On Mar 20, 2013, at 6:14 PM, John Mousel <john.mousel at gmail.com> wrote:

> Can you comment on a GASM type approach to find a solution for the null 
> space? I notice that the null vectors that successfully make the true 
> residual drop are only complicated in a very thin band around the interface. 
> This band is easy to identify using a level set. Other than that, the null 
> space vector has a low frequency variation. My thought was to break the 
> matrix into two sub-matrices, and somehow apply GAMG as a preconditioner on 
> the far matrix, and ILU on the interface-adjacent matrix. Is this dumb or a 
> complete misunderstanding of GASM?
> 

The null space in GAMG is not a projection, it does not have to be exact.  Do 
you try using the 6 RBM or giving GAMG coordinates?

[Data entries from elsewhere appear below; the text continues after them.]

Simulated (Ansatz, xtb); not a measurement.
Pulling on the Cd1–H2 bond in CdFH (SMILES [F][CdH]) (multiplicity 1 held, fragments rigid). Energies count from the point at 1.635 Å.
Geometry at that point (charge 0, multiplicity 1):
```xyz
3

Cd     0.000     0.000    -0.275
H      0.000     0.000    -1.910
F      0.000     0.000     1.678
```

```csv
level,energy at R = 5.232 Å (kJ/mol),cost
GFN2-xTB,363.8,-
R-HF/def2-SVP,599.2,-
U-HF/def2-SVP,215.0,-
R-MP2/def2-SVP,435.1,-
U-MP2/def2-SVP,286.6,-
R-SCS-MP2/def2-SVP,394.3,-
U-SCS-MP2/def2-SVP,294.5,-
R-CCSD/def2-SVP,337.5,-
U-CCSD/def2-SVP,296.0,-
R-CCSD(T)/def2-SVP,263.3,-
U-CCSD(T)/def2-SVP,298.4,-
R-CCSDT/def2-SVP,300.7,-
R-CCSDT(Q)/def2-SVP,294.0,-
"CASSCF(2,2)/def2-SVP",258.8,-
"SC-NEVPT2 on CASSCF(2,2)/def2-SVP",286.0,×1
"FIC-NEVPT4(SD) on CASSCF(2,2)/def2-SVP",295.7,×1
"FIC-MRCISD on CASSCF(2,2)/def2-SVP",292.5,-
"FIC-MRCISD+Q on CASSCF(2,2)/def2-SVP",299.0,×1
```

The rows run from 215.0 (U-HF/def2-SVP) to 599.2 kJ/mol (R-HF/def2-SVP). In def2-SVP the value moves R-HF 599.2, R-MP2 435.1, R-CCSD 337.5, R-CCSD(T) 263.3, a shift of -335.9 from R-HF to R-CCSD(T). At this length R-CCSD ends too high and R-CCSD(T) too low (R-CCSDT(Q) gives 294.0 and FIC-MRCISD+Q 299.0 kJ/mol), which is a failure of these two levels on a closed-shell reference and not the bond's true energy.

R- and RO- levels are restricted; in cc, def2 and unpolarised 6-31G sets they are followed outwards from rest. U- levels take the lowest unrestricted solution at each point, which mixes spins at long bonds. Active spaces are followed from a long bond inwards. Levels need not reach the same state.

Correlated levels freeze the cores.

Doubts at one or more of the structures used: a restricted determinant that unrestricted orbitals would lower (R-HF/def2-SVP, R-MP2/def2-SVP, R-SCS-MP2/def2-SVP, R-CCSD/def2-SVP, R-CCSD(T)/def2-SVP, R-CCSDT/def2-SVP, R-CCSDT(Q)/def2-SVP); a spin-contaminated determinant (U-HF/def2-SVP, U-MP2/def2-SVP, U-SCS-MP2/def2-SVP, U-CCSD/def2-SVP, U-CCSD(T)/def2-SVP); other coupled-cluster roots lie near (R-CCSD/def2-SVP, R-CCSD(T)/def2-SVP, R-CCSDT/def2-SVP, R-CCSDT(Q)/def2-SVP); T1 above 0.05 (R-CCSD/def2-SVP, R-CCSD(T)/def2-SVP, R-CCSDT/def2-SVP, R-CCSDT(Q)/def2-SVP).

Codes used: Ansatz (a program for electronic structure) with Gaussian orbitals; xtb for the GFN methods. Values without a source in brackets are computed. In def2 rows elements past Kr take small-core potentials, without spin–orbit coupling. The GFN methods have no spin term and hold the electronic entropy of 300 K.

Also, you might try not smoothing the (-pc_gamg_nsmooths 0).  Unsymetric 
matrices can work better this way.


> 
> On Wed, Mar 20, 2013 at 5:08 PM, Jed Brown <jedbrown at mcs.anl.gov> wrote:
> 
> On Wed, Mar 20, 2013 at 5:04 PM, John Mousel <john.mousel at gmail.com> wrote:
> I've wanted to scrap this approach for a long time, but moving away from 
> these GFM-type treatments is not a choice that I've been allowed to follow 
> through on for various reasons which are out of my control.
> 
> Unless there are some clever tricks to characterize the null space or to keep 
> preconditioners compatible with the null space, the folks making the 
> decisions might have to reconsider. It doesn't matter how sexy a method looks 
> if it requires a solve and that solve cannot be done efficiently.